On Monday 25th, at the start of my first day in the WWF-UK office, the death of WWF-UK’s Director of Programmes, Dr Jill Bowling, was confirmed along with 23 passengers on a helicopter in Nepal.

Jill was the reason I joined WWF. I have mixed feelings about NGOs, given the tendency for big egos to badly manage, sometimes confusing their public purpose and the values from which this arises, with their own status or that of their organisation. But Jill embodied a different approach. In the three times I met her, and few times we discussed on the phone, I found someone who was focused on the imperative of positive change for people and planet. Someone who wanted to support and enable talented and decicated people to achieve more than they could on their own. I was really looking forward to working with and learning from her.

Jill was in Nepal to mark a historic event, which illustrated both the need for and practicality of people living in harmony with nature and with eachother, to gain welfare, wellbeing and meaning from our living planet. “This historic step is an important landmark in the history of biodiversity conservation in the country… the devolution of power to local communities, especially with regard to natural resources and equitable sharing of benefits,” a press statement issued by the WWF Nepal said.

There was a memorial service in the offices of WWF-UK for Jill and Jenn Headley who had also worked at WWF-UK previously and died in the crash. Jill was a trustee of the Alliance of Religions and Conservation ( and a representative lead the service. To the staff he said of Jill: “you are her memory, you are her future.” Part of Jill’s legacy will be expressed though how we embrace the message of people-planet unity that underlay the important work in Nepal that she was there to celebrate.
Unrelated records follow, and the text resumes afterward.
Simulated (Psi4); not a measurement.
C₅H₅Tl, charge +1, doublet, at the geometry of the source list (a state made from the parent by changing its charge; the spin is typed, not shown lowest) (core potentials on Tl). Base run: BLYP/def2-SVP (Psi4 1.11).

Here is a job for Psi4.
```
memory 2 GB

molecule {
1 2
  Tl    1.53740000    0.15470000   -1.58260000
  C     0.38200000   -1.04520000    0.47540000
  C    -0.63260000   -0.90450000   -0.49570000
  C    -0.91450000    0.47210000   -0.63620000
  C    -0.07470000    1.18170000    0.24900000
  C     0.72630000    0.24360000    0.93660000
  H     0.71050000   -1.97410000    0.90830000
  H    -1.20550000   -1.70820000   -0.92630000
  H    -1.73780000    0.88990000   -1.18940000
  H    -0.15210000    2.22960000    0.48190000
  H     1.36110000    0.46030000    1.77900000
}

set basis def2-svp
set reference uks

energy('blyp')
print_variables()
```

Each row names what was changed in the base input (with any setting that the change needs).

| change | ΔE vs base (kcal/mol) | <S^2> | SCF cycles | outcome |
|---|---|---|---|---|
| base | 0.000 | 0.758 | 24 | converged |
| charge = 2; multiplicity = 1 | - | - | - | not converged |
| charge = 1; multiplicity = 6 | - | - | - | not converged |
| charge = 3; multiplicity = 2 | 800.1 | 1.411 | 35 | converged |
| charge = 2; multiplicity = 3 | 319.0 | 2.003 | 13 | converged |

This blog was meant to be about my random attempts at understanding things, and where failing that then just musing or laughing. With such sad and shocking news the only option is to seek some learning, some truth, some implication… thankfully Jill’s life is fertile for such lessons and legacy.

The week before, from the airport on her way to Nepal, Jill called me and apologized that she was not going to be in the office on my first day. Those little things speak volumes, don’t they? Thank you Jill.